The Secretary of State concluded that a decision to change the number had a much wider impact on the constitutional balance between constituency members and list members as well as potentially the political balance, and "therefore you cannot do that lightly".[107]

57. The Government has taken a strong line against the possibility of increasing the number of Assembly Members from 60 to 80. However, a 60 Member Assembly may not prove sufficient to carry out its scrutiny and legislative roles. In that event, the National Assembly for Wales and Parliament may at some date in the future wish to reassess the size of the National Assembly, at which time the electoral process will also need to be considered.

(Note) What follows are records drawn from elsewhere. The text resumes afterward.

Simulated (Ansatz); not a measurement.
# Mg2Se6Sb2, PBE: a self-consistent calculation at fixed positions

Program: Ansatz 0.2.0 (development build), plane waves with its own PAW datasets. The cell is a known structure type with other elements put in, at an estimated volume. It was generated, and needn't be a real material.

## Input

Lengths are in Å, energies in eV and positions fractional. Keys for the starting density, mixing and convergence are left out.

National Assembly Committees

58. Paragraph 2.16 of the White Paper states that "the Assembly should generally be able to establish such committees as it sees fit in accordance with its Standing Orders".[108] It also explicitly stated that "the crucial point is that the Assembly's committee structure should in future be a matter for Assembly discretion rather than be fixed by statute".[109] When we took evidence from the Presiding Officer, he voiced his support for that approach. He argued that the National Assembly should be allowed to construct its committee structure as it sees best, so long as it was "within a framework of legislation which is broad and flexible enough to allow it to do that".[110]

59. The Presiding Officer highlighted what he saw as the structural problem of a National Assembly of 60 Members: "of 60 people, 15 of them are either in cabinet or are party leaders or are chairs of committees. That is more than 20 out of that number to begin with. Naturally, if they are committee chairs, they are to be counted amongst committee members; but, as you all know, the role of a chair is slightly different to the role of a committee member as far as being part of a committee is concerned. In order to be an ordinary committee member, that only leaves us practically 30 plus members who would be free to carry out committee work".[111]

60. With respect to Committees, we reiterate the concerns raised with us that the 60 member limit on the National Assembly and the size of the National Assembly payroll vote has the potential to place serious strains on the National Assembly Committees' ability to carry out its scrutiny of the new Welsh Executive. The Government will need to be alive to this potential danger when it introduces its Bill.

REGIONAL COMMITTEES

61. In evidence, the Presiding Officer also raised the future status of the Regional Committees. He stated his belief that those committees would be abolished in the post 2007 National Assembly. He argued that he did not think that they would be necessary in the future. In their place he wished to see "committees looking at the [Assembly] Measures, and the select committees scrutinising the administration to travel regularly around".[112]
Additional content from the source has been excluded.